HSBC is to cut up to 25,000 jobs around the world – including as many as 8,000 in the UK – as its chief executive, Stuart Gulliver, embarks on a fresh strategy to reduce costs and bolster returns to shareholders, reports The Guardian.
Gulliver has already cut the workforce to 257,000 from 296,000 since he took the helm in 2011. The number of employees is now on course to hit 208,000 as he signalled another wave of reductions to turn the bank’s focus towards Asian markets and adopt digital technology.
Hundreds of branches will be closed in seven major markets including the UK, where the bank employs 48,000 in total.
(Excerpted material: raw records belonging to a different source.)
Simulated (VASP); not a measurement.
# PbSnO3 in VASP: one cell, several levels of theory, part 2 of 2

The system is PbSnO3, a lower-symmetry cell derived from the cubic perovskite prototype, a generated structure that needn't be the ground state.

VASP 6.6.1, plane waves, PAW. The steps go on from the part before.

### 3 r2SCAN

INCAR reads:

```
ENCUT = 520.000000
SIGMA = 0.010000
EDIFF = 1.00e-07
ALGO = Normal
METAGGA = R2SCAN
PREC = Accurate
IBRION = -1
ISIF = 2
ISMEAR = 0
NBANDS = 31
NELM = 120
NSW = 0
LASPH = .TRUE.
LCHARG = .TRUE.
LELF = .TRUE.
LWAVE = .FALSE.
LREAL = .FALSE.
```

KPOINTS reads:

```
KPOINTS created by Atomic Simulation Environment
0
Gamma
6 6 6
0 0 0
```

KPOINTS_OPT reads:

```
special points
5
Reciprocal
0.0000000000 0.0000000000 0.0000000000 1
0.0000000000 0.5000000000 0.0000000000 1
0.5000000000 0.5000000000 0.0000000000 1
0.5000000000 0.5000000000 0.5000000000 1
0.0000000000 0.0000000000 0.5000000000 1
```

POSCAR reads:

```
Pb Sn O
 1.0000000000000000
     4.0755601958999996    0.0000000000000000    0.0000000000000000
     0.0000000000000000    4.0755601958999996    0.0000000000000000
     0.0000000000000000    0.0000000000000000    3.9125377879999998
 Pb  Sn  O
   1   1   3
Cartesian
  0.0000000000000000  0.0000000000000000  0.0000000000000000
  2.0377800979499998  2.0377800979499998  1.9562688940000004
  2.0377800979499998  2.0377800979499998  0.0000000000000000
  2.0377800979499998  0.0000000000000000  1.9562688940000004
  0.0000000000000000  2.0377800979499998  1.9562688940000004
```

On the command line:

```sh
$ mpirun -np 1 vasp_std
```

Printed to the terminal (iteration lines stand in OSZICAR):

Unions in Britain reacted angrily. “After all the scandals of recent years, frontline staff have suffered time and time again as they are forced to pay with the mistakes of others with their jobs, their terms and conditions and their reputation,” said Dominic Hook, Unite’s national officer for finance.
In a detailed presentation to shareholders Gulliver also set out the criteria the bank will use to decide whether to keep its headquarters in the UK, where it has been based since 1992 when it moved from Hong Kong to facilitate the takeover of Midland bank. A decision will be made by the end of the year.
The job cuts are not part of that review, which will kickstart a debate about the government’s tax policy and attitude to financial services companies – two of the 11 factors HSBC will use to determine whether to stay based in London. The UK bank levy, which costs HSBC £700m a year, will be part of HSBC’S decision and has sparked speculation that George Osborne could launch a review of the measure in his Mansion House speech on Wednesday.
Regulatory changes already under way in the UK mean that HSBC is also setting up new operations in Birmingham to be the local head office of its “ringfenced bank”. All banks must comply with rules coming into force into 2019 to have a ringfence separating their high street and investment banking business, a measure that is intended to make banks safer for customers.
Gulliver revealed that this Birmingham-based bank will employ 26,000 and use a different name to HSBC. Some 15 years ago HSBC replaced Midland’s griffin logo with its red and white hexagon brand. He repeated that it was too early to say if this business would eventually be sold off.
The strategy review – entitled “Actions to capture value from our global presence in a changed world” – involves what Gulliver is describing as a significant reshaping of the business. Operations in Turkey and Brazil will be sold although a small presence will be maintained in Brazil, which will 25,000 off the workforce total. The Mexican and US businesses. which Gulliver had previously described as underperforming, will be retained.
While he is overhauling the bank, he is not changing its structure as a global universal bank – one with a high street presence, major investment bank and commercial banking operations – and dismissing suggestions for a break-up of the business.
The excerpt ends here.